Mexico is running out of time to hit its ambitious goal of generating 30% of its power from clean sources by 2020. However, the 2013 energy reforms are starting to materialize, and we are witnessing a fundamental transformation of the Mexican power markets. Although many projects have been slow to hit meaningful milestones, 2017 looks to be the year when real progress will start to take hold.[adright zone=’190′]
The reforms affect everything from the day-ahead markets to transmission access rights and long and midterm wholesale power auctions.
The increased competition, innovation, industrialization and efficiency are creating opportunities for new participants to satisfy the growing demand for power in Mexico.
Interest in the wind and solar space in Mexico grew exponentially in 2016, and the trend is expected to continue in the short and medium terms. Projects are starting to move toward the finish line. That is not to say there are no hurdles to project development. Low power prices, transmission constraints and landowner issues persist.
In December 2013, Mexico enacted major constitutional reforms that completely transformed the energy landscape for the country by effectively ending state monopolies in power generation (among other things). Implementing legislation and regulations has created a legal regime that opens the door to increased foreign direct investment and has the potential to create a market-based system for power generation and sales. The most important laws, regulations and market participants are briefly described as follows:
Ley de la Industria Electrica (LIE). The so-called “Power Industry Law” established the new market model for the generation and commercialization of power. Even though the LIE opened the power sector to private participants, it reserved certain strategic functions for the government, including planning, regulation, control, transmission and distribution.
The LIE empowered two regulatory entities: the Comision Reguladora de Energia (CRE), in charge of regulating and supervising the energy industry; and the Centro Nacional de Control de Energia (CENACE), in charge of operating and maintaining the national power grid and the wholesale power market. The LIE also provided for the creation of the Certificados de Energias Limpias (CELs), or clean energy certificates, to promote the development of clean energy resources. In particular, one of the most important components of the new power market scheme in Mexico is the wholesale power market, whereby private parties can compete in the generation and commercialization of power. The wholesale power market is regulated by the CRE and operated/managed by CENACE, and it provides power generators and marketers with access to the national power grid through power auctions.[adleft zone=’190′]

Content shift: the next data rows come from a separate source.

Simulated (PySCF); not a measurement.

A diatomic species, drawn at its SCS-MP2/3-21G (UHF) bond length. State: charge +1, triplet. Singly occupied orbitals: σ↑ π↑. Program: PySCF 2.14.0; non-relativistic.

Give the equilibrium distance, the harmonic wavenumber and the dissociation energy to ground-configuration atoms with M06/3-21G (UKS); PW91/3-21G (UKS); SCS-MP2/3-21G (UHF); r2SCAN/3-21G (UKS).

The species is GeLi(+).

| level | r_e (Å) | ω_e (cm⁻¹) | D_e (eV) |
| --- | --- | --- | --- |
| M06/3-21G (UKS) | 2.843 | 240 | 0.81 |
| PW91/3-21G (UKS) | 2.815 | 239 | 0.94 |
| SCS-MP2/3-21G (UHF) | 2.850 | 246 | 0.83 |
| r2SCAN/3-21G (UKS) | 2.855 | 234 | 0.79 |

Ley de la Comision Federal de Electricidad (CFE). The “CFE Law” was modified to allow the CFE, Mexico’s state-owned power utility company, to establish a corporate structure that promotes efficiency, profitability and value creation.
Basically, the changes to the CFE Law were enacted to allow the CFE to adapt and compete in the new power market. Although some matters are still reserved for the state, as will be mentioned, the CFE has been charged with becoming a “productive enterprise,” concentrating on developing a commercially viable system capable of meeting growing demand for power.
Ley de Transicion Energetica (LTE). Mexico’s “Energy Transition Law” created guidelines to promote the development of sustainable energies, which primarily consist of a set of specific minimum clean energy generation goals to be achieved by 2018 (25% of power from clean energy), 2021 (30% of power from clean energy) and 2024 (35% of power from clean energy).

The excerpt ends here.